When people asked me about my plans to study abroad and I would tell them that I was going to Australia, their responses were usually the same. They all asked me ‘why?’.  ‘Why Australia?’, ‘Don’t you study history?’, ‘Isn’t that a waste of time?’. There seemed to be an overwhelming opinion that Australia had little history to offer.. Despite what you may have been told thus far, there are many reasons why history students should study abroad in Australia. I will touch on three of these reasons for you today. Not only will you encounter a vast and complex history, you will gain a diverse and unique insight into some of the most engaging and pressing debates in the academic field of history today.

1: Australia is home to some of the oldest surviving populations in the world. The First Nations people of Australia (the Aboriginal and Torres Strait Islander peoples) are estimated to have occupied what is now known as the Australian nation for an estimated 50,000-70,000 years. According to the 2005 National Indigenous Languages Survey (NILS), at the time of colonialisation there were around 250 different Indigenous languages spoken across the nation in line with roughly 250 regional groupings. Each regional group could contain smaller clans which meant even sections of larger language groupings could encompass up to 100 related dialects. To say that Australian history is limited to the time period following colonisation ignores the historical presence and cultural diversity of the First Nations peoples. It is disrespectful and upholds colonial power dynamics by implying that only colonial history is relevant. Choosing to study history in Australia does not have to mean a brief and settler-centric approach to history. It can also mean an exploration of the art, music and oral history of some of the oldest populations in the world.
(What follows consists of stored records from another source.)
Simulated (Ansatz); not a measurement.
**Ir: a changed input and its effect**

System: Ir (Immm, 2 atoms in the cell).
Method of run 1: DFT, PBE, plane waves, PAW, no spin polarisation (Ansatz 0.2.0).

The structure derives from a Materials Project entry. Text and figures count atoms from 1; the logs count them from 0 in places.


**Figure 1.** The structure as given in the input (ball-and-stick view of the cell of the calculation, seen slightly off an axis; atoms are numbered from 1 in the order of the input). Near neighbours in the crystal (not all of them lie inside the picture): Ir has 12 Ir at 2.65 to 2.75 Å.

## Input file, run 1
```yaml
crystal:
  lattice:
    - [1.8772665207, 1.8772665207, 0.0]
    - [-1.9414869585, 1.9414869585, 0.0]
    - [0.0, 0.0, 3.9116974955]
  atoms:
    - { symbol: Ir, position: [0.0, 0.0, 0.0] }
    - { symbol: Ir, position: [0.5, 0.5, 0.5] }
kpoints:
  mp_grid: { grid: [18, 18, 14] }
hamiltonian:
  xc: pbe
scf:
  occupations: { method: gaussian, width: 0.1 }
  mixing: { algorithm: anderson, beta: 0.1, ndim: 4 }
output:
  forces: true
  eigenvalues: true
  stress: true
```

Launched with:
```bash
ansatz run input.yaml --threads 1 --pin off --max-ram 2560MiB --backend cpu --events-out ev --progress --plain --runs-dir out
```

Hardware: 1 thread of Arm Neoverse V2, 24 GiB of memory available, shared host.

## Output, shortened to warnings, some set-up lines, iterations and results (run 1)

2: Nevertheless, if colonial history is of interest to you there is no better place to study it than Australia. From the forced transportation of British convicts on the First Fleet in 1788 to the transformation of Australia from a dominion in the ‘British World’ to an independent nation, there are so many routes to explore. Plus, the advantage of English being the Australian lingua franca means that you won’t run into any language barriers when looking at source material. What’s not to love? If the history of imperialism, nationalism and post-colonialism interest you, then I urge you to consider Australia as a top destination for your time abroad. It is about time that as KCL History students we broaden our horizons and engage with these issues of empire outside of the former Imperial metropole that is London. It is only with alternative perspectives and experiences that we can truly widen our knowledge of the past.

3: Australia is also a fascinating location to study abroad because of its connection to the core modules of the KCL History BA. The history of memory and public history is a highly charged and current historical and political debate within Australia. The structural inequality between those of settler descent and those of Aboriginal and Torres Strait Islander heritage has permeated the academic and institutional world of history in Australia. This is particularly the case for museum exhibits and matters of curation. For example, there have been debates regarding the type of display given to Indigenous cultural artefacts in museums across Australia, with matters of homogenisation and ethnography being particularly critiqued. There have also been calls to ‘Indigenize’ these spaces to bring the power of curation and self-determination back to the Indigenous communities and away from the historically colonial institutions. If you are interested in the politics of public history and memory or even the idea of working in museums yourself in the future, I would highly recommend Australia as the destination for your study abroad experience.